Trisha Baga’s engaging installation at the Whitney Museum’s Lobby Gallery, Plymouth Rock 2 (2011), combined video and a number of small floor-scattered objects. These seemed as if they had been ejected from the main visual event, a large wall projection. This video was a nonlinear essay on the history of the Rock and local tourism, with subtexts on immigration and the sea itself. The installation reconfigured and extended an earlier exhibition, “Rock,” which appeared at London’s Vilma Gold Gallery in spring 2012.

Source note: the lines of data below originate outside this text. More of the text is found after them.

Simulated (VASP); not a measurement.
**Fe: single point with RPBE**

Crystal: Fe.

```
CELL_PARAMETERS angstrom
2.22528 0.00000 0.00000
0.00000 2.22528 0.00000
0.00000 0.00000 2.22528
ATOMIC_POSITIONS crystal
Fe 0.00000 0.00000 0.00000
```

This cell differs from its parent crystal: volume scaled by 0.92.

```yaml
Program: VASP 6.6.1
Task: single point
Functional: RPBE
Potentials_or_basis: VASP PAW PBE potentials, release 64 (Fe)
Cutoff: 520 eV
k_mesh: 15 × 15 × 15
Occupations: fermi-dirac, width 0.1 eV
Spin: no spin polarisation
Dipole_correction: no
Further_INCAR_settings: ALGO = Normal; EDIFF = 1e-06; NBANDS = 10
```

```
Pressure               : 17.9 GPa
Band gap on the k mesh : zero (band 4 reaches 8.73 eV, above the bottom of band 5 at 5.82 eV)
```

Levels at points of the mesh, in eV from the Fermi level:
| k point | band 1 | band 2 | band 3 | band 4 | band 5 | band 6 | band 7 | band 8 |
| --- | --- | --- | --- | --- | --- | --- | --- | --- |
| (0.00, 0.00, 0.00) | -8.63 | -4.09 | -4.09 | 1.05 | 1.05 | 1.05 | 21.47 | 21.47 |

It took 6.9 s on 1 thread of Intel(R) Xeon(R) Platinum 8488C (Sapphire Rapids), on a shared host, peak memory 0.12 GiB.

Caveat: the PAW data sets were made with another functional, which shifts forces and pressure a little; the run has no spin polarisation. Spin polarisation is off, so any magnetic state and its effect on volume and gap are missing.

Among the objects were a roll of paper towels, foam-core assemblages, a sideways photo of Britney Spears, a plastic water bottle and a boom box, some of them detritus left over from the piece’s construction. Their seemingly random arrangement belied what was in fact a tightly ordered space marked by a careful attention to minute details of assembly. The second video, projected from the floor at the back of the gallery, threw out a spectrum of colored shapes that overlapped the main projection, and fell on the objects and incidental items such as the security camera overhead.
Hanging on the wall where the main video was projected were two small paintings, a flyer for a Chinese restaurant and a small rice paper window shade that became focal points where the two videos occasionally met and played off one another. Light and silhouette, video geometrics and narrative interacted with viewers and objects to blur distinctions between abstraction and representation. Baga demonstrates a clever economy of means, but she also elicits an experience of the uncanny in her particular blend of the ordinary and playful. Seemingly accidental, improvisational occurrences imbued the most common items with a sense of mystery.
Florida-born, Baga has a background in sculpture and performance as well as video. Within several years of receiving her MFA from Bard in 2010, she is becoming known for an immersive process of assemblage, painting and shadow play, and a skillful use of electronic image compositing. However, the narrative loop of Plymouth Rock 2 does not entirely fulfill its potential of coming to terms with the history referenced. American culture is presented as the debris of a routinely unexamined societal consciousness, and the focus on the incidental failed to open a discussion beyond the delicate pathos on display.
Baga’s concurrent one-person show at Greene Naftali in Chelsea consisted of five works in which she used many of the same installation techniques. It was more ambitious than the Whitney show in scale and scope, but the work felt crowded. In The Story of Painting (2012), BBC art commentator Sister Wendy discusses in voiceover the history of painting while 3D electronic squiggles and color fields float across the artworks inventoried, in a challenge to the history of art as one of masterpieces. Baga’s commentaries on both high and low art are astute, but she can too simply rely on ironic juxtaposition to highlight the gap between the two without offering any particularly new perspectives.
Meanwhile, the modest six-minute, single-channel piece Studio Photos 2012, projected at floor level in the farthest corner of Greene Naftali, offered clues to Baga’s practice. It documents her studio process, showing how random objects influence her methodology, and revealing that synchronicity and unself-conscious invention form the resolute basis of her work.
Photo: View of Trisha Baga’s Bag’s Circle, 2012, video installation with acrylic paintings, foam sculptures and mixed mediums; at Greene Naftali.